@vathpela @tek Given how much worse the alternatives are, and how impossible it would have been to get people to move off of encodings, I'm glad UTF-8 exists.
Don't take me wrong, I'm quite aware of the issues with UTF-8, but I (choose to) believe that if it wasn't for UTF-8 we'd still be drowning in ASCII, and it would be impossible to tell the English-only speaking minority that supporting letters other than what was used to write inscriptions in ancient Rome might actually be useful.
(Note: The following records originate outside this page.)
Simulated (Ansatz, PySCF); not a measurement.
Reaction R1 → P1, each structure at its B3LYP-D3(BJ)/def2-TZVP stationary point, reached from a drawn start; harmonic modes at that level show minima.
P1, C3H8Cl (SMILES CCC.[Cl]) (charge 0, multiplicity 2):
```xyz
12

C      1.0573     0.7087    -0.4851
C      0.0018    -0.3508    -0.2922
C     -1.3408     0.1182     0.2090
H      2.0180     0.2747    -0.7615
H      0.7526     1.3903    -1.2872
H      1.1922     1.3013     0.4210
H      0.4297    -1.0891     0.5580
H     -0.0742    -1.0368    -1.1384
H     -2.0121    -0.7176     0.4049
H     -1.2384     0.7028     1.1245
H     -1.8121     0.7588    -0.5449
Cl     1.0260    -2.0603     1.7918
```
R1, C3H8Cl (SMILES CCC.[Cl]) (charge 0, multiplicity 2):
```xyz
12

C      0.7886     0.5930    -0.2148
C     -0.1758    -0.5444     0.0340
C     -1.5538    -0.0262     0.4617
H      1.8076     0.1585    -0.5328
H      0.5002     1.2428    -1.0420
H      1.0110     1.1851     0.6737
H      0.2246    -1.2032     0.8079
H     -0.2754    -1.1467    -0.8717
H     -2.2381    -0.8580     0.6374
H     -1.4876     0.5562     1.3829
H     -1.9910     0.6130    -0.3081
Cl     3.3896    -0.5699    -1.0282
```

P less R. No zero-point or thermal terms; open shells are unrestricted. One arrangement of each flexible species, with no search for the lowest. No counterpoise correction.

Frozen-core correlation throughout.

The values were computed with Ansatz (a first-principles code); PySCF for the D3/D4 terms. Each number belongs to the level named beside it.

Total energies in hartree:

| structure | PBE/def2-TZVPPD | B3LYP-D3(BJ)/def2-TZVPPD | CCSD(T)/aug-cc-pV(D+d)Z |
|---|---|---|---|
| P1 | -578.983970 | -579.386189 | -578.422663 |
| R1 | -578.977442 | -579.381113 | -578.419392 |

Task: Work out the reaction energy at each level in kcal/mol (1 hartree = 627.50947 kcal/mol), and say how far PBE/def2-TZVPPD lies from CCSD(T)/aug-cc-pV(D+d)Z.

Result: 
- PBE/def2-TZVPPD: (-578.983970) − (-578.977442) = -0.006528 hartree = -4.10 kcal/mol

@vathpela IMHO, redundancy and/or checksums should be implemented on different layer, not in text encoding
Like, there's many, many ways to keep bits from corrupting, which are applicable in different cases
And forcing one particular inside of text encoding itself is...meh
Same for compression btw. For some texts (CJK in particular) UTF-8 is sub-optimal, but even basic deflate makes it compact enough
TL;DR: UTF-8 is not perfect, but having one encoding for every text outweighs
@AVincentInSpace @vathpela Unicode currently only reserves code points 0..0x10FFFF (https://en.wikipedia.org/wiki/Unicode_block), so all existing CPs fit in 21 bits.
But @djl was saying we don't have to waste 32 bits to encode the most common code points since UTF-8 came along. This chat here only uses 8 bits per CP/character.
@tek @AVincentInSpace @vathpela
Well, I wasn't actually saying that, but at least in the Anglophile universe, since UTF-8 is just ASCII with an escape bit, it does that. Nicely.
My irritation, and rant, is that if I want to actually do some programming with strings (that use both Japanese and English), I really really really don't want to muck with a variable-width encoding.
But, as I understand it, even UTF-32 is a variable-width encoding _if I program for it correctly_.
Sigh.
@djl @AVincentInSpace @vathpela Ah, got it.
I don't think that's the case for UTF-32, though. By definition, I think every code point is encoded as exactly 4 bytes.
@tek @AVincentInSpace @vathpela
Another issue here is that one of the worst sins in programming is _premature optimization_.
As someone whose serious programming experience was all before 1990, my intuitions are way off for modern processors.
I'm dealing with 500 MB of Japanese text on disk, and reading them into Python and searching them is zippy quick on a PC.
So, IMHO, the world would work fine if the folks at Unicode defined a 32-bit fixed-with encoding, and we just used that.
@AVincentInSpace @vathpela @tek
My understanding is that UTF-32 uses escape characters to get to rarely used characters, and thus is a variable-width encoding.
@tek @djl @vathpela Okay, but that's still multiple codepoints. The ASCII sequence "ffi" can be displayed as a single glyph depending on your font. So what?
(Okay, technically that's a ligature, which is distinct from a glyph in that a glyph is to be treated as a single character for the purpose of selecting text and a ligature is not, but unless you are implementing a textbox where the user can select text from scratch, you do not need to care about the difference, and unless you are developing a UI toolkit you almost certainly do not need to care about anything besides codepoints.)
@tek Every now and then the Cambridge CST exam papers include a question like "explain why even experienced programmers sometimes have problems with character codes".
You could write pretty well anything you liked.
Originally what was expected was an essay about things like escape sequences on Flexowriter tapes; in my day it was about conversion between EBCDIC and ASCII; these days it might be about obscure characters in URLs.
@tek if they keep adding emoji we'll have to invent UTF-9!!!
(That's a joke)